Volkswagen, Europe’s largest automaker, is scaling back its forecast for deliveries in 2023 as it grapples with lagging sales of its electric vehicles, but the company said on Thursday it hoped to bolster its position in China through increased collaboration with local technology companies.
Financial targets for the year remain unchanged, the company said in its half-yearly financial report, but it expects deliveries of between 9 and 9.5 million vehicles for the year, widening the downward range from the 9.5 million previously forecast.
For decades, Volkswagen was the leading automaker in the Chinese market, which contributed nearly half of its earnings. But failure to understand Chinese customers’ appetite for electric vehicles has cost the German carmaker market share, and deliveries in China fell for the first half of the year.

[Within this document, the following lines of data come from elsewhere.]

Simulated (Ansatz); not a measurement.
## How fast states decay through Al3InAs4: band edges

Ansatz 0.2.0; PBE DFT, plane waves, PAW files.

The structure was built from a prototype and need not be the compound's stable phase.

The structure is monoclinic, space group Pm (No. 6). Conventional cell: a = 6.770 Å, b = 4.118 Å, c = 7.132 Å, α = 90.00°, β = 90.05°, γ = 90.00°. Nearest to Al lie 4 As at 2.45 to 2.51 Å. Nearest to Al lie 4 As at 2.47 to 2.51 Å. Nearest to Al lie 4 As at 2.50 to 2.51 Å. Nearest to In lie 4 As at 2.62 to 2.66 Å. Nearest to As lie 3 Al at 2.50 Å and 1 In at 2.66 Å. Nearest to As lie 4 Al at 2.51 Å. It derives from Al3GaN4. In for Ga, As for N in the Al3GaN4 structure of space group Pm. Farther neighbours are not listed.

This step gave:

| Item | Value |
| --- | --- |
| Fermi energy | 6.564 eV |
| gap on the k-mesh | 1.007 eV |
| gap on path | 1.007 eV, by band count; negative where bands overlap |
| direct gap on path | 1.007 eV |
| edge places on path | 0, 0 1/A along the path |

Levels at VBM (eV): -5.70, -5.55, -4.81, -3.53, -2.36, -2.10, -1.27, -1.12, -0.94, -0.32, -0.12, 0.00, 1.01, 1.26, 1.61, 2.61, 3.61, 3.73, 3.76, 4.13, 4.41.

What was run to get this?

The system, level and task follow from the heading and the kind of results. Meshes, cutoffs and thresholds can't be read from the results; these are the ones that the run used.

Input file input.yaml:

Shares fell more than 3 percent on Thursday.
Volkswagen said its after-tax earnings fell by 20 percent in the first half of the year, to 8.5 billion euros, or $9.45 billion, compared with the same period last year. But overall revenue increased 18.2 percent as the company stemmed some of its losses in China, where deliveries were down 1.2 percent.
Western Europe provided the company with its strongest business, with 1.65 million vehicles ordered in the first half of the year, and 200,000 of them — or 12 percent — were electric vehicles, the company said. It expects wait times to reduce by the second half of the year, when constraints on supplies and transport as well as logistics tangles will ease.
The company also confirmed that it had sold its Russia operations, including a manufacturing plant, for €125 million. The sale of Volkswagen Group Rus to Avilon, a Moscow-based dealership, was announced in May.
The China Strategy
As part of an effort to claw back ground lost in the Chinese market, Volkswagen said on Wednesday it would invest $700 million for a nearly 5 percent stake in XPeng, a Chinese start-up that makes electric vehicles.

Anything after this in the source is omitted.